In 2012, before most of the financial community made the jump, Nasdaq started their journey to the cloud. They quickly progressed—launching a data warehouse, new products, and new marketplaces. After encountering scalability issues, they migrated to a data lake and optimized their data infrastructure by 6x.

The migration saved significant maintenance costs and opened the door for analytics, ETL, reporting, and data visualization use cases.

An opportunity arises from a better data infrastructure: analytics

Opportunity 1: Empowering business users

Business users at Nasdaq previously struggled to access the data they needed. Data requests were a complicated process, requiring business stakeholders to submit tickets in order to receive the reports they needed. The reports could be provided by any of Nasdaq’s four distinct data teams—who owned which data product was unclear, which created confusion and overlap.

“Our vision was to have business users participate in the transformation of our data logic,” said Michael Weiss, Senior Product Manager at Nasdaq.

Opportunity 2: Provide new types of data access to clients

As the cloud-native data stack developed, so did the requirements of Nasdaq’s business clients. Delivering static reports was no longer enough. With their unique datasets in hand, Nasdaq saw an opportunity to build data products for these new needs.

“Clients were becoming increasingly more likely to ask for dynamic access data, whether it be APIs or visuals,” said Michael. “We then searched for tools that could solve this new demand.”

But to get there, Nasdaq still needed to overcome several roadblocks.

Data for analytics: not as simple as it sounds

Data optimized for performance, not for querying

Nasdaq’s unique trading data is both a valuable differentiator and their biggest challenge for analytics use cases.

“Trading system data is really complex. It is optimized for performance, not for querying or analytics as most message data is,” said Michael.

The large data volume also added an extra layer of complexity. In 2019, Nasdaq operated 25 to 35 billion transactions daily through their “data warehouse-lake.” But, after 2020, it increased to 100-125 billion per day.

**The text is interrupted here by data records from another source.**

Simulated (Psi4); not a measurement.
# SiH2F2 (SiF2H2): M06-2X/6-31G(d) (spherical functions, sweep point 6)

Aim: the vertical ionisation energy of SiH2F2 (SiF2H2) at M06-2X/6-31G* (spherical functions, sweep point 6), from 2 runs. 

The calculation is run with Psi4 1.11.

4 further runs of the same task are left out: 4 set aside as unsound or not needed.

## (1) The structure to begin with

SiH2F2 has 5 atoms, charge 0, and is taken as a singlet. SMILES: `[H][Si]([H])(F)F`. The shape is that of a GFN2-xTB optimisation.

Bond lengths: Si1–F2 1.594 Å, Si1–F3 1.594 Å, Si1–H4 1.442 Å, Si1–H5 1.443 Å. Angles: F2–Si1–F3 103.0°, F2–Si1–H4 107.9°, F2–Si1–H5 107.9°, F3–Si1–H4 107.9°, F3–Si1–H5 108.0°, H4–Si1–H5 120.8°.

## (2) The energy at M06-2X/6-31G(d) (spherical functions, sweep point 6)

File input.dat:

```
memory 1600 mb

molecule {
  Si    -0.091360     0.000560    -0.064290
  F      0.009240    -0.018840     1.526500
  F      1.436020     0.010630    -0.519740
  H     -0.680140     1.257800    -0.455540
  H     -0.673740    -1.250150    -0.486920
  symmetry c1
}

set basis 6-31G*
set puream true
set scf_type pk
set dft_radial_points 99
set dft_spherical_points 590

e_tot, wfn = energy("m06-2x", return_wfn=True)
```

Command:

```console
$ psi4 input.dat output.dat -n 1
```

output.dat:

Legacy ETL tools locked business users out

One of the main blockers in onboarding business users to data modeling was Nasdaq’s legacy data tools. They used a combination of Pentaho and “a lot of SQL scripts running around for various things.”

“Even though business users wanted to engage with the data, our legacy data infrastructure didn’t allow it,” explained Michael.

Teams working in silos

Nasdaq’s teams therefore resorted to creating their own data stacks for their reports. Because new data requests took weeks or even months to address, teams would try to solve their own data requirements.

“Business users couldn’t sit around and wait for the reporting team to add a column to a report, get insights into making a pricing change, or see what's actually happening in their markets,” said Michael.

Monolithic SQLs script

SQL scripts were an important part of Nasdaq’s data infrastructure. Different data teams were using SQL for analysis data ingestion. However, a lack of documentation and collaboration meant they were becoming monoliths.

“SQL scripts were hard to maintain. When the person in charge of them would leave the company, we’d have no idea what was in there. And then we had to rewrite the code,” said Michael.

Moving to a secure, modern data stack with the support of dbt Cloud

Building for end users: sales and executives

It was clear from the get-go that a move to a different data stack wasn’t just about the tooling, but about the end user. Nasdaq’s team had a vision to onboard business users into the data modeling process—their new tools needed to enable team members across the company with different technical skills to participate.

“It’s about the people you pick tools for,” explained Michael. “And it’s hard to pick tools for sales people and executives.”

Success meant unlocking a previously-unattainable velocity for Nasdaq’s business teams. They would no longer have to wait for reports and miss the window where an insight could change the outcome of a business decision.

“To me, self-service is not just necessarily about the capability of someone to get access to data, but how quickly you can give them the answer to something that they don't have the answer to today,” shared Michael.

dbt’s Enterprise support sets the new data stack up for success

One of Nasdaq’s concerns about moving to a new stack was onboarding analysts. Setting up development environments was something most analysts had never done before.

“I didn't want to have to sit with each team member and guide them through a complex install as we brought in new analysts,” said Michael.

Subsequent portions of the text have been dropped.